Union Budget 2023: Colliers’ seven expectations for real estate sector

Union Budget 2023: Colliers’ seven expectations for real estate sector

The real estate sector has shown strong signs of recovery through 2022. Here are some key suggestions by real estate experts to ensure sustained growth of the sector through 2023.

Housing demand is likely to sustain through 2023: Colliers Housing demand is likely to sustain through 2023: Colliers

The year 2022 has been a robust year for Indian real estate. The upcoming budget arrives close at heels of the rising housing loan interests, elevated inflation levels, and slow external demand. According to real estate consultants Colliers, the upcoming budget should “focus on stirring demand for affordable housing, sops for the start-up community and incentivise sustainability in the real estate sector.” With strong demand for property witnessed through 2022, the Union Budget, they expect should provide a stimulus to the stakeholders to let the momentum continue through 2023. Here are seven points up consideration when it comes to the sector, says Ramesh Nair, CEO, India, Colliers.

Steps to boost demand in mid and affordable housing segment
Benefits should be provided for housebuyers to boost demand in this segments and further full tax holiday under Section 80IBA should be continued. It was earlier extended till March 31, 2022. This can provide a boost to rental housing in the affordable segment. 

Tax exemption on rental income
There should be 100 per cent exemption for rental income up to Rs 3 lakh for houses costing up to Rs 50 lakh to incentivize owners to rent out their houses to the targeted segment.

Separate deduction for principal repayment
There should be a separate deduction for the repayment of the principal amount of the home loan, which is currently clubbed under section 80C. At present, the ceiling of the deduction for principal repayment of housing loan is Rs 1,50,000 along with other tax saving instruments. Alternatively, the overall ceiling limits of section 80C can be raised up to Rs 500,000 which can further spur investments.

Softening input costs load
Raw material costs have been constantly on the rise for the last three years when they touched the highest levels on March 22 led by supply chain constraints. The average cost of construction rose 10-12 per cent YoY. The government should take steps to reduce the GST on such materials especially cement which corresponds to 28 per cent of the total cost. Input Tax Credit (ITC) can also be levied on raw materials to boost commercial and residential development.

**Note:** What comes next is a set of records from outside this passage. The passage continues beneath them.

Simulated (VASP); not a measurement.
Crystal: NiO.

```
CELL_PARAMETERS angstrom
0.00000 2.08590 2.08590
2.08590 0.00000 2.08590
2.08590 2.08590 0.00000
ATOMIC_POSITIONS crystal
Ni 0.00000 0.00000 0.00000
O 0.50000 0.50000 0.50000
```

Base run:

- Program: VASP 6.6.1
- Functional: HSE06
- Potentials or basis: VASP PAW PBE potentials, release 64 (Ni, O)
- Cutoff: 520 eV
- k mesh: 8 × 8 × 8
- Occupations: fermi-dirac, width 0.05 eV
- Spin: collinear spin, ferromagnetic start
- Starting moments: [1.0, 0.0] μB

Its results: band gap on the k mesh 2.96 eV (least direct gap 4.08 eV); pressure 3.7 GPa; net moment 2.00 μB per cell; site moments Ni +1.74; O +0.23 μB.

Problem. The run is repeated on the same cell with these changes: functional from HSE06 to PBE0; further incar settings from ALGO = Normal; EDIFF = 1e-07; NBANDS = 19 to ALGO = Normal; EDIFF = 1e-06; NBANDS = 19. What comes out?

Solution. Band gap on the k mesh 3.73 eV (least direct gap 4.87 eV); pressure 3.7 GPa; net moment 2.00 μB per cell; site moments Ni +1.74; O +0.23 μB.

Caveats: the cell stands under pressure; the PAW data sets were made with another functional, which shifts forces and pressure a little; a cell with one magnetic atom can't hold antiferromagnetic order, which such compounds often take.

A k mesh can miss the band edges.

Tax benefits for REITs to attract more investment
The presence of high-quality tenants has led to uninterrupted revenue for the REITs, ensuring stable returns to unit holders. The budget should make provisions for tax reductions in REITs by reducing TDS rate from the present 10 per cent. This will give a major thrust to the sector and improve the flow of working capital. Further, investments made in REITs can get an exemption under section 80C, starting Rs 50,000, this can provide a thrust to the investors. 

Start-up-centric initiatives for higher investments in innovation and tax breaks
Start-ups can be offered with policies that can reduce input costs, enhance liquidity, and stimulate financial enclosure for certain sub-sectors. The budget can infuse certain assistance to save time and financial savings in forming a business. For instance, registering for GST, obtaining MSME certifications, the number of tax filing and tax slabs for firms qualifying under Start-up India Scheme can be done through a single window clearance system. A separate tax and regulatory framework can be created for Private Equity or Venture capitals and start-ups.

Incentivise the development of sustainable buildings
The government can provide incentives to companies that are engaged in climate-responsive projects.   Developers and investors who are engaged in building green buildings can be exempted from income tax for any 10 consecutive years in a 15-year block. The sovereign green bonds announced in the previous budget should be further given a push in during 2023. As India gears up to implement the strategies addressed during COP 27, a robust sovereign green bond framework would aid in raising funds and improve investor confidence. The government can also create a 5-year plan to steadily scale up the usage of green bonds.